In the next section (pp. 185-190), I continue to be edified by what Wright affirms, and mystified by what he denies. This is the section where he discusses the surrounding context of Romans 3:28, which says, “Therefore we conclude that a man is justified by faith without the deeds of the law.”
Describing the run-up to this statement in the first chapters of Romans, Wright says, “Clearly nomos means ‘Torah’ throughout” (p. 185). But, as we have seen, this is not true. There are places prior to this where nomos clearly does not mean Torah. The law speaks to those who are under the law (Rom. 3:19), and the nomos speaks in the form of a grim litany from Psalms and Isaiah. In that list Paul doesn’t quote Moses once, which should be relevant, depending on where Wright sets the boundaries of Torah. I generally use the word Torah to describe the law of Moses. But however elastic the Torah might be, it certainly does not stretch to include the “law unto themselves” (Rom. 2:14) that Gentiles could glean from the stars and from their hearts. I believe that Wright has clearly overstated his exegetical point here.
At the same time, he clearly wants to get past the current wrangles, a point he has made more than once.
“‘Imputed righteousness’ is a Reformation answer to a mediaeval question, in the mediaeval terms which were themselves part of the problem” (p. 187).
The reason I think Wright is confused about all this (and not in the position of one who denies imputation straight out) is because he consistently affirms in tangled backhanded ways what he thinks he must be rejecting.

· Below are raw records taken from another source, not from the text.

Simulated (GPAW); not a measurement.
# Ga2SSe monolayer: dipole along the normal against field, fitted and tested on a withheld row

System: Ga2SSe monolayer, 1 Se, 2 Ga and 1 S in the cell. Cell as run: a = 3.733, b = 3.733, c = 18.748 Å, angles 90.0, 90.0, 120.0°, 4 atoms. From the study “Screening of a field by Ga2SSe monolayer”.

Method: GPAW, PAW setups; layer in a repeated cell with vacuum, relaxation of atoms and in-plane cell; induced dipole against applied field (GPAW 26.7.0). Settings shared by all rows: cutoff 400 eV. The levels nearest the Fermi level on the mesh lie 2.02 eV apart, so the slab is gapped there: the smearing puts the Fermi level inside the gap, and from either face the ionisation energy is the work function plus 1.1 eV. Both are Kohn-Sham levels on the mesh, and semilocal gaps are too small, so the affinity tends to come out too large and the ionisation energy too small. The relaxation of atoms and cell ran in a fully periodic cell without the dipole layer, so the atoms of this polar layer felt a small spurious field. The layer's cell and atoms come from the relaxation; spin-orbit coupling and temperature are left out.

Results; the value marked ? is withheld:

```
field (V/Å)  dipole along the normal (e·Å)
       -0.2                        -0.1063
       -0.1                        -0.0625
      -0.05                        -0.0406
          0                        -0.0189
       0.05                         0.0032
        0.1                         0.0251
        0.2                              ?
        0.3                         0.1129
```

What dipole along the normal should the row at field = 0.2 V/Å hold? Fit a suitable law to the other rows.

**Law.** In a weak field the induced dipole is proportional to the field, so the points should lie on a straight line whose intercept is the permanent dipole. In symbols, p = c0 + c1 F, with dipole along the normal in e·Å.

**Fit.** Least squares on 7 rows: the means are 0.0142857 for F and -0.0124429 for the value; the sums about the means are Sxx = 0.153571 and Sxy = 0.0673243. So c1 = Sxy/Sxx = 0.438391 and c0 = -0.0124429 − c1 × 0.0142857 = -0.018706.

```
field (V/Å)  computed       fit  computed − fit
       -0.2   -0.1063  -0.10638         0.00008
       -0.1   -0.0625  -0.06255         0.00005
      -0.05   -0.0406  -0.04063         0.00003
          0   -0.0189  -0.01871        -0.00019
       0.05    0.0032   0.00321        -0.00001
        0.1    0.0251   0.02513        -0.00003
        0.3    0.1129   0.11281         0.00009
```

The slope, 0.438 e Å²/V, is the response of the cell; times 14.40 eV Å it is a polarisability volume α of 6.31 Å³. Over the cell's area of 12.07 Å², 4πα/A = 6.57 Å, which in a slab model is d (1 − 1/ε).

Wright affirms that in His death, Christ was dying as a substitute. What does the word substitute mean? How does the substitution work? In a game of basketball, when one player substitutes for another, he goes in and the other one comes out. If Christ substituted for me that way, then I do not understand how His playing in the game counts as my playing in the game. But there is another kind of substitution, that of covenantal representation. I have a representative in Congress who votes there on my behalf. He represents me, substitutes for me. What he does, I am considered to have done. Paul teaches in chapter five that this kind of federal representation is the basis of Christ’s substitution for all who believe.
Adam was my representative in the Garden of Eden, and in that situation I did poorly, as it happens. But the last Adam came to another tree four thousand years later. I did a lot better that time.